Financial Trading Blog
BOE Expected to Cut Rates Despite Budget Turmoil
The BOE is expected to proceed with a quarter-point cut despite the Budget turmoil, but traders are now keen to know what will happen next.
Has Inflation Improved Enough
Economists unanimously expect the BOE to cut interest rates by 25 basis points when it convenes on Thursday. The markets have also generally factored in this sentiment. Markets have been unsettled following the Chancellor's autumn Budget, which was more tax and spend-heavy than anticipated. The so-called bond vigilantes are active, pushing up yields on the benchmark 10-year gilt, which has caused the pound to appreciate against the dollar. Markets are concerned that an increase in taxes will be passed on to consumers, along with higher spending and increasing demand, both of which would leave inflation higher in the medium to long term. While this may mean the BOE won't be as aggressive in cutting rates throughout the coming year, it has left expectations for the upcoming meeting largely unchanged.

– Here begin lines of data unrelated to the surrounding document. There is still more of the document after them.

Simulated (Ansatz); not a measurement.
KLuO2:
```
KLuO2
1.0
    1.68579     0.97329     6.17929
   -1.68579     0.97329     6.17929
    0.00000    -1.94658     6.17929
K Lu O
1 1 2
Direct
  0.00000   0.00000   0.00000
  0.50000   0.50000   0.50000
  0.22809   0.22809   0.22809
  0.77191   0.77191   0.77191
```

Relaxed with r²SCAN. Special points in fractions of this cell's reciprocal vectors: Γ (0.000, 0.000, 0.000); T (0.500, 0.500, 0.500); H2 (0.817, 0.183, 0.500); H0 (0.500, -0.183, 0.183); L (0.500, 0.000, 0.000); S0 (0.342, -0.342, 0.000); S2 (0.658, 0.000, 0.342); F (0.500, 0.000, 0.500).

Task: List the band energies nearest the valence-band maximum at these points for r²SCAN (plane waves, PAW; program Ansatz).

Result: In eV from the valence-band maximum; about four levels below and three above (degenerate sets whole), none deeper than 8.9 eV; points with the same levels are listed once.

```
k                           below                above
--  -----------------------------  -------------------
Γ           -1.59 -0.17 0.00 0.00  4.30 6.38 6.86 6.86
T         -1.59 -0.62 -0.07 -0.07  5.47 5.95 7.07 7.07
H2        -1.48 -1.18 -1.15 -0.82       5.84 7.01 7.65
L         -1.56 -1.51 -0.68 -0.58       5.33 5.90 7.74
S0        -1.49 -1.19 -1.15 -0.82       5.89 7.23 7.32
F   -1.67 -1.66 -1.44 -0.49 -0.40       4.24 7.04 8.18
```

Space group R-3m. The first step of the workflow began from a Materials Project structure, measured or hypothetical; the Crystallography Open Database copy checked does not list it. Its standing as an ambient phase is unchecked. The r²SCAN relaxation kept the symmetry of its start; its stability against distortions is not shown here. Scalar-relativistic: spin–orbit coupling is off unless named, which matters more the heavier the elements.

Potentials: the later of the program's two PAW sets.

Inflation has recently dropped below the target. However, BOE Governor Andrew Bailey has previously cautioned that services inflation remained elevated, so a rapid downward trajectory for rates should not be expected. He admitted that services inflation has normalised at a faster rate than the Bank had anticipated. Headline inflation fell to 1.7% in September, below the BOE's 2.0% target, though core inflation remained high, along with average earnings growing at an annual rate of 4.0% at the last measure. Strong wage growth from a tight labour market is also seen as contributing to higher inflation, with the headline rate expected to rise above the target in the coming months before settling back down.
The Vote That Counts
With the BOE poised to reduce interest rates for the second time in this cycle, investors might closely examine the voting split to comprehend the likelihood of future rate cuts better. During the previous rate cut, the vote was a narrow 5-4 in favour, with markets likely anticipating a wider margin this time to justify expectations of further easing. The bank has one more meeting scheduled this year. Some analysts suggest that the BOE could adopt a quarterly rate-cutting pattern to gradually lower rates as core inflation slowly normalises. If the BOE does not indicate that additional cuts will follow at the December meeting, this slow rate easing progression could gain traction.
This implies that the market is now pricing fewer rate cuts for the BOE than its main counterparts, the Fed and the ECB. The turmoil from the budget could prompt the BOE to reinforce the gradualist approach to avoid unsettling investors further. Meanwhile, volatility in the GBPUSD rate stems from the other side of the Atlantic, as former President Donald Trump assumes the unofficial title of President (re)elect, with dollar yields rising in anticipation of fewer rate cuts in the coming months. The stronger dollar has reversed the pound's early gains against the dollar.
GBPUSD in Impulse Structure
GBPUSD seems to have commenced a downward trend from the peak of 1.3434, displaying a 5-wave impulse pattern to 1.2843. Although a potential corrective leg above 1.3050 and towards 1.3070 and perhaps 1.3185 cannot be ruled out, the pair remains vulnerable to further declines. Support below the short-term swing low and the 1.27 threshold sits at 1.2661.
Key Takeaways
The BOE is expected to proceed with a 25 basis point interest rate cut despite the recent Budget turmoil, although traders are keen to understand the central bank's future policy trajectory. While inflation has moderated below the 2% target, services inflation and solid wage growth remain elevated, potentially necessitating a gradual approach to rate reductions. The voting split at this meeting could provide insights into the likelihood of further easing measures. Meanwhile, volatility in the GBPUSD rate is influenced by factors such as the US political landscape and shifting market expectations for rate cuts by major central banks.